How to Position Yourself as the Obvious Expert
In 90 Days or Less Without Spending a Fortune on Advertising
by Elsom Eldridge Jr. and Mark L. Eldridge
ISBN-10: 0972094164
ISBN-13: 978-0972094160
PROS: Straightforward, information-dense. Has quotes, ideas, and examples from a lot of professionals.
CONS: Focus limits the book. Some exercises not as useful as others. Erratic consistency.
SUMMARY: A must-read book on self-promotion that is useful to anyone looking to promote themselves, network, and connect. It is focused on consultants and coaches, but is actually useful to most any professional.
"How to Position Yourself as the Obvious Expert" is a book aimed at consultants and coaches who want to promote themselves and their business. The approach they take is simple – if you want to promote yourself, you need to position yourself as an expert, the obvious expert, people will want to go to you.
This book is on how to make sure people think of YOU when they want someone to fill a need, consult, or otherwise help them out.
The book is broken into highly specific chapters focusing each on a different method of establishing yourself in people's minds, hearts, businesses, and even communities as an expert. Each chapter stands on its own, and ends with an exercise or series of exercises to help you out.
The chapters are more than exercises and general advice. Almost every page contains a useful bit of specific advice culled from a consultant, coach, or other business/career expert. These bits and bites of information take the book from useful to indispensable – they bring the basic advice alive by making it personal and giving specific ideas.
The end result is an impressive book – you've got basic advice that's useful and well categorized, and additional advice and ideas from nearly 200 other people the authors talked to. It's hard NOT to find something useful to your career.
Despite this being a book on promoting yourself, it's also got a strong and deliberate element of ethics to it. There's an entire chapter on giving back and how it's good for the business and the soul. This isn't one of those win-at-any costs books, it's one with heart.
There are a few flaws. The exercises are of varied quality and usefulness, and are most likely useful depending on individual knowledge and inclination. The depth of advice can very from general to specific.

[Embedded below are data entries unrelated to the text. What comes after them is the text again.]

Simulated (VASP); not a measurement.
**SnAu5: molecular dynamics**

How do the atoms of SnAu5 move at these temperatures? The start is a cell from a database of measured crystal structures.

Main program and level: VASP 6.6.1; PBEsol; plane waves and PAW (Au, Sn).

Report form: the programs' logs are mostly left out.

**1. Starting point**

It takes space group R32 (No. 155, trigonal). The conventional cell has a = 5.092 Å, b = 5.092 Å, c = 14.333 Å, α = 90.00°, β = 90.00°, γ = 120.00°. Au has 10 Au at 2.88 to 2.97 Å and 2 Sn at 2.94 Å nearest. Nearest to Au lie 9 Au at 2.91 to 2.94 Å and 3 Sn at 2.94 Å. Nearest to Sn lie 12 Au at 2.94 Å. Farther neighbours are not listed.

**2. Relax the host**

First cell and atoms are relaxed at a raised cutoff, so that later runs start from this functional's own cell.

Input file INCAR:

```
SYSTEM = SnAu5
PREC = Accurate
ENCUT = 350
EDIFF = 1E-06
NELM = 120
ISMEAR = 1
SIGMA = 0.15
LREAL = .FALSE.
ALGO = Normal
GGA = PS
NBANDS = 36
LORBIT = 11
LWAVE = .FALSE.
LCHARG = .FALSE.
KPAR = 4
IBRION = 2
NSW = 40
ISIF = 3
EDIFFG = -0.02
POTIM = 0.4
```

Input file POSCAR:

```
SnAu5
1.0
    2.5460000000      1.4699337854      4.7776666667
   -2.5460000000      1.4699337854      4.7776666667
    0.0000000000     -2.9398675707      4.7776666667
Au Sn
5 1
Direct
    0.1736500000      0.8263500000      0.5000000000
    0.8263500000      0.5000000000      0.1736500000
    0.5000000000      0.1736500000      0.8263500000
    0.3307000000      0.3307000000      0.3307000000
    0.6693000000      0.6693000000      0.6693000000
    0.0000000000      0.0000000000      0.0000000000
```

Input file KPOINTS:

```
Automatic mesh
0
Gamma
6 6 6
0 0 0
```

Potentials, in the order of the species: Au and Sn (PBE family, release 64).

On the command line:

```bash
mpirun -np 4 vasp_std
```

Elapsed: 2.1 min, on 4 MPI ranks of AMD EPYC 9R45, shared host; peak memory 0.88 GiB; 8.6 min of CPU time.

The book is meant for coaches and consultants, but frankly, its useful for any professional – because professionalism IS about establishing yourself as an expert. In these days of personal branding, it dovetails nicely with business trends.
This one is going into the "must read" list for Fan To Pro. There's just too much in this book for you not to read it – if not outright own a copy. It also is a fantastic gift for professionals you know.